Divorce contract
Divorce contract

Today, the Fast of Esther, is also marked by many as International Agunah Day, aimed at raising awareness of the problem of women whose husbands refuse to grant them a Jewish divorce (known as a get). It largely overlooks the parallel problem of men whose wives refuse to receive a Jewish divorce, however.

JOFA, the Jewish Orthodox Feminist Alliance, explains why the Fast of Esther was chosen to mark the problem of agunot (chained women) and women who cannot obtain a get: “It is the only day [in the Jewish calendar] that commemorates the power of a single woman to change the course of Jewish history. Esther has become a symbol of the strength that lies within each of us to change our personal and communal circumstances. On Ta'anit Esther, we want to call attention to the plight of agunot - victims of get refusal - within the Jewish community. As Esther asked the community to fast, we ask you to make this communal day of fasting and repentance one in which you keep in mind women who cannot get a Jewish divorce. Like Esther before us, we want to let those in power know that this is an issue of community concern. We must solve this problem and help the long-suffering women in our midst.”
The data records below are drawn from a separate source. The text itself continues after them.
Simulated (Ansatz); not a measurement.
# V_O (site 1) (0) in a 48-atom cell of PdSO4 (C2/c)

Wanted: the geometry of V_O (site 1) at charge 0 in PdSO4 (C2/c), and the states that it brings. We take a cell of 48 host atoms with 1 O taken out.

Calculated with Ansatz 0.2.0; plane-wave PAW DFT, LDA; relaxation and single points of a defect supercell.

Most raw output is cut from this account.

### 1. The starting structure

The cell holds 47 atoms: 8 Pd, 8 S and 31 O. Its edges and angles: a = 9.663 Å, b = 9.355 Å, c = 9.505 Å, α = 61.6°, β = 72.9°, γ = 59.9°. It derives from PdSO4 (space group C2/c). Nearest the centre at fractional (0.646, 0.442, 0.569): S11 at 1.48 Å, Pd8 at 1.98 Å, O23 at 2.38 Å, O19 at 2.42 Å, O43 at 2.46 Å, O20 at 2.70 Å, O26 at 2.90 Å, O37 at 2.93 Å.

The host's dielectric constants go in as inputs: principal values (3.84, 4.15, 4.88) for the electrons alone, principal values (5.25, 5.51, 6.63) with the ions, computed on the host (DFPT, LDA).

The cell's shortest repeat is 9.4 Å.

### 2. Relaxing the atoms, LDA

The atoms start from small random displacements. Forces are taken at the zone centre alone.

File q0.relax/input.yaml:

The setting for the problem is that under Biblical law, a man cannot be coerced to give a Jewish divorce to his wife. This places the wife of a recalcitrant husband in an untenable situation, in that she is unable to marry again, have children, or live the normative Jewish family life that she seeks. She is often forced to pay for her get, if she can and if he agrees, either monetarily or otherwise.

On the other hand, a man is proscribed by Rabbinical law from giving his wife a get if she does not agree to receive it – placing him, in the worst-case scenario, in a parallel at-her-mercy situation.

Israeli women’s groups have estimated that there are many thousands of agunot, because they include also those women whose husbands' whereabouts are known but who have not given their wives a divorce.  However, Rabbinical Courts statistics from 2008 show 180 cases of female victims of get-refusal and 190 cases of men whose wives refuse to receive a get. The Rabbinical Courts often send search parties around the world to find husbands who have gone into hiding, and employ the sanctions that Israeli law allows for get-refusal. These include jail, cancellation of credit cards, and prevention from leaving the country. Women's groups complain that the sanctions should be used more often.

Rachel Levmore - rabbinical court advocate, coordinator of the Council of Young Israel Rabbis and Jewish Agency’s Get-Refusal Prevention Project, and author of a Halakhic work on prenuptial agreements for the prevention of get-refusal – has written that given the different definitions and different versions of the precise number of agunot, the emphasis should be placed on preventing the sad situation from occurring in the first place.

“Everyone agrees that there are victims of get-refusal,” she wrote in 2009. “Everyone has read rabbinical statements that the incidence of get-refusal has gone up in these last generations… everyone agrees that there is great potential at this point of women leaving the faith and bringing [illegitimate children] into the world unable to marry within the general Jewish community; everyone agrees that victims of get-refusal and agunot together with their families undergo great human and religious suffering… All those who relate to the aguna problem would do well to turn their focus from the question of numbers to the proposals for and implementation of solutions.”

Levmore herself, together with several rabbis, backs a pre-nuptial agreement solution stipulating heavy economic sanctions against the side that refuses to cooperate in the event that, after professional marriage counseling has not worked, a requested divorce is not finalized within a certain amount of time. Many rabbis have said that such an agreement is not enforceable in Jewish Law, rendering it misleading and therefore harmful. Levmore has responded, “If we don’t try it, we’ll never know whether or not the rabbinical courts will accept it.”

Why Only Women?
One husband whose wife is demanding a high sum of money in exchange for agreeing to accept a Jewish divorce from him – she has sued him in civil court – told Israel National News, “Why doesn’t JOFA just use the word ‘spouse’ in its campaign against get-refusal? Does JOFA not realize that the torment a woman can put her husband through is the same as what a husband can put his wife through?”

Levmore says the campaign focuses on women because their plight is more severe in that it is Biblically-mandated, while men can find solutions that are either only Rabbinically prohibited or involve the signatures of 100 rabbis. She emphasizes, however, that the prenuptial agreement she helped author is mutual and seeks to prevent get-refusal from either side. 

It is generally assumed that the vast majority of divorces in Israel, between 80-85%, are initiated by women. Men’s rights advocates say this is due to several factors, among them the plethora of women’s organizations, estimated at around 800, the counseling that is freely available to women who wish to divorce, and the favorable child-custody arrangements that women receive more often than men.